Teenie Hodges, Soul Guitarist and Songwriter, Dies at 68 – NYTimes.com



 

Teenie Hodges, Soul Guitarist and Songwriter, Dies at 68

 
Photo

Teenie Hodges at the House of Blues, New Orleans, in 2008. Credit Ebet Roberts

Teenie Hodges, a guitarist and songwriter whose lithe touch on songs by Al Green and others helped shape the sound of Memphis soul in the 1970s, died on Sunday in Dallas. He was 68.

The cause was complications of emphysema, his daughter Sheila said.

Along with his brothers Leroy, on bass guitar, and Charles, on organ, Mr. Hodges was part of the celebrated house band at Hi Records in Memphis starting in the late ’60s. Distinguishing themselves from the raw style of Stax, the city’s pre-eminent soul label at the time, Hi and the producer Willie Mitchell developed a jazzier and more languid approach that still had grit and rhythmic punch.

Mr. Hodges was crucial to that sound. His warm, loosely strummed chords and gently strutting funk on Mr. Green’s classic songs like “Let’s Stay Together” and “Tired of Being Alone” made him a connoisseur’s favorite, and helped establish the Hi players as one of the premier studio teams in R&B, on par with the Funk Brothers at Motown, Stax’s regular group and the players at FAME Studios in Muscle Shoals, Ala.

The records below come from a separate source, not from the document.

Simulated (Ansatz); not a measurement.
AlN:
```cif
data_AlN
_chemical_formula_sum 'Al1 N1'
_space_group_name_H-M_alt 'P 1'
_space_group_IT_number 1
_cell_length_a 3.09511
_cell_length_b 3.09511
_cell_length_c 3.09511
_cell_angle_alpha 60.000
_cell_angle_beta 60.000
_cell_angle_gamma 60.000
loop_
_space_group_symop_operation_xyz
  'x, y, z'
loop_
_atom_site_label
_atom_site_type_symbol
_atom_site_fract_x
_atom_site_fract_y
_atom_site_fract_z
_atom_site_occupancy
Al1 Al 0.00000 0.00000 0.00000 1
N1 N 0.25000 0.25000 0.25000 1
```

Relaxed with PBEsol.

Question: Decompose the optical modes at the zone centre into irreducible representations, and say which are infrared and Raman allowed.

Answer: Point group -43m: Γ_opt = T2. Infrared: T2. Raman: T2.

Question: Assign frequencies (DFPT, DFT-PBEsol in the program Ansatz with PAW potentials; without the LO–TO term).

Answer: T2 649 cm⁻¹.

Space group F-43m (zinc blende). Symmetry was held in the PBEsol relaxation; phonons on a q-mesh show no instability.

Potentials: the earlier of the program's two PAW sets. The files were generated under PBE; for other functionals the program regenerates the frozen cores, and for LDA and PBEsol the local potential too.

Mr. Hodges was also a frequent songwriting collaborator of Mr. Green’s. Among the hits they wrote together are “Love and Happiness” and “Take Me to the River,” which has also been recorded by Talking Heads, Bryan Ferry, Etta James and many others.

The Hi band — which in addition to the Hodges brothers included the drummers Howard Grimes and Al Jackson — also played on records by Syl Johnson, Ann Peebles and O. V. Wright. In 1976 the group, under the name Hi Rhythm Section, made its own record, “On the Loose,” with the musicians also performing vocal parts, but it sold poorly.

Mabon Lewis Hodges was born on Nov. 16, 1945, in Germantown, Tenn., a suburb of Memphis. One of 12 children, he grew up adoring Delta blues, and by age 12 he was playing guitar in his father’s blues band, the Germantown Blue Dots. While still a teenager he was taken under the wing of Mr. Mitchell, then known as a trumpeter and bandleader with a sophisticated style and a contract with Hi Records.

Mr. Hodges — whose brothers gave him his nickname on account of his height — quickly became an in-demand guitarist in Memphis, playing on Sam and Dave’s “I Take What I Want,” released by Stax in 1965. (Mr. Hodges also received a co-writing credit on that song, along with Stax’s house writers Isaac Hayes and David Porter.) By the late ’60s Mr. Mitchell had begun to devote himself to producing, with the Hi band taking shape around him.

The group remained intact through most of the ’70s, but began to splinter after Hi was sold in 1977. Around that time Mr. Green, the label’s star, abandoned secular music for gospel, although he reunited occasionally with Mr. Mitchell and the Hi band over the years. Mr. Mitchell died in 2010.

Mr. Hodges and his brothers continued playing through the ’80s and ’90s with blues and R&B musicians like Albert Collins and Otis Clay. In 2006 Mr. Hodges reached a new audience when he was a featured performer on “The Greatest,” an acclaimed album recorded in Memphis by the indie-rock singer and songwriter Chan Marshall, who performs as Cat Power.

In addition to his daughter Sheila, Mr. Hodges’s survivors include five other daughters, Cheri, Velencia, Shonte, Tabitha and Inga; two sons, Reginald and Mabon II; and nine siblings, including Leroy and Charles. The popular rapper Drake, whose real name is Aubrey Graham, is a nephew of Mr. Hodges’s.

Decades after his recordings with Mr. Green, Mr. Hodges remained something of a hero to fellow musicians. Boo Mitchell, a grandson of Willie Mitchell who inherited his studio, recalled a recent recording session in which well-known players like Boz Scaggs, Spooner Oldham and Ray Parker Jr. all quizzed Mr. Hodges about guitar trivia on songs like “Love and Happiness” and reached for their smartphones to record his impromptu guitar lesson.

“That guitar at the beginning of ‘Love and Happiness’ — guitar players all over the world still try to play that riff,” Boo Mitchell said this week, “but nobody plays it like Teenie.”

Correction: June 26, 2014 

An earlier version of this obituary misspelled the given names of two of Mr. Hodges’s daughters. They are Cheri and Velencia, not Sheri and Valencia.